BUFFALO, N.Y. - Centre Ville Leino took a quick glance around the Buffalo Sabres' locker-room and was encouraged to see the number of familiar veteran faces coming off the ice from practice.
That's a sign the Sabres are getting healthier which, for Leino, also means they're starting to once again resemble an NHL team.
"It's definitely a confidence builder," Leino said Wednesday. "When we're healthy, you look around and there's a lot of good players and it's a really deep team. But you take five guys out of it, it's almost like a minor-league team. So it's definitely a huge difference."
After spending the past month losing one player after another to injury, the Sabres are preparing to welcome back a number of healthy reinforcements—Leino, defenceman Tyler Myers and centre Tyler Ennis.
Leino's missed nine games with a broken left foot, and projects he could be ready to return by as early as Saturday, when the Sabres host Winnipeg. Leino, one of the Sabres high-priced off-season additions, felt fine after spending nearly two hours on the ice, including a half-hour session before practice.

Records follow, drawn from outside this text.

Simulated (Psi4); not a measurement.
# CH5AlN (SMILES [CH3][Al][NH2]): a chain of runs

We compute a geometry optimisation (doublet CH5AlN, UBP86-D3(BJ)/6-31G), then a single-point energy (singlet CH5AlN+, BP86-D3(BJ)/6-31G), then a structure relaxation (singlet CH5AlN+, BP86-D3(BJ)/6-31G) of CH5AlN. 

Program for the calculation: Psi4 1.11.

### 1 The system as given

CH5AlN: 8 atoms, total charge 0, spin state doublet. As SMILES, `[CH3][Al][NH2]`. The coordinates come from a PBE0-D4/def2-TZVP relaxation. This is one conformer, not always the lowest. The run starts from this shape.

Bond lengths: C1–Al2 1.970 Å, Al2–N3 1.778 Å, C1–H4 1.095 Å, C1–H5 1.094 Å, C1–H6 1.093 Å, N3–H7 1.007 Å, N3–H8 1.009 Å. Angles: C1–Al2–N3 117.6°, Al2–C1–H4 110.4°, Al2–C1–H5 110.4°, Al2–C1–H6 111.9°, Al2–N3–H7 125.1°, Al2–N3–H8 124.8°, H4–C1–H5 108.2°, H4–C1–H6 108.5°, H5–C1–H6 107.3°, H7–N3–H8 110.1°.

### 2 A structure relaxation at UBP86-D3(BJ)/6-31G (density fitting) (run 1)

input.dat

Myers is eyeing to return for Friday's game at Carolina after tests showed his broken right wrist is fully healed. After missing 19 games, the 2010 NHL rookie of the year gave his wrist its first significant test in practice by firing off a number of hard slap shots.
"I feel as good as I can be," Myers said. "I have that peace of mind that I can really bear down on it."
And coach Lindy Ruff didn't rule out the possibility of Ennis being back in the lineup by this weekend. The speedy, play-making centre has missed six games with an ankle injury.
"It's very encouraging," Ruff said. "We feel they're important pieces to our team. We're getting good players back."
That doesn't leave Buffalo injury free. Defencemen Christian Ehrhoff and Andrej Sekera are out indefinitely with upper-body injuries.
But it's still a marked improvement for a team that has had 18 players miss at least one game due to injuries, and at one point was playing minus nine regulars.
The injuries have taken their toll. Buffalo's 4-3 win over Edmonton on Tuesday was only the team's second in eight games (2-5-1) and sixth in 20 (6-10-4).
The Sabres haven't won consecutive games since winning four in a row from Nov. 4-11. And the ever-changing lineup put a dent in the offence. Prior to beating the Oilers, the Sabres had been held to two or fewer goals 13 times in their past 20 games.
On the bright side, Buffalo (18-17-4) still has a winning record and sits 11th in the Eastern Conference standings, only four points out of playoff contention. That's a lot better than where the Sabres were a little over a year ago, when they required a 29-11-6 surge to secure a playoff berth on the final weekend of the season.
And yet, the expectations were much higher for a team that opened the season with a high-priced lineup and a first-year owner in Terry Pegula, who made no secret of his objective to build an immediate contender.
Ruff acknowledged the injuries and the mounting losses ate away at his team's confidence.
"I don't think there's any doubt that losing is stressful," he said. "Losing the number of players, and bringing up the number of players, and losing tight games, and not being able to finish games has been stressful."
He's hoping the win over Edmonton could be a turning point.
"I think you wrap your arms around the good stuff that starts to happen," Ruff said, particularly noting how forward Drew Stafford ended a lengthy slump with a goal and two assists against the Oilers. "We've had a couple of players who have been pretty frustrated by their offensive output. And I thought last night, they gave us a spark."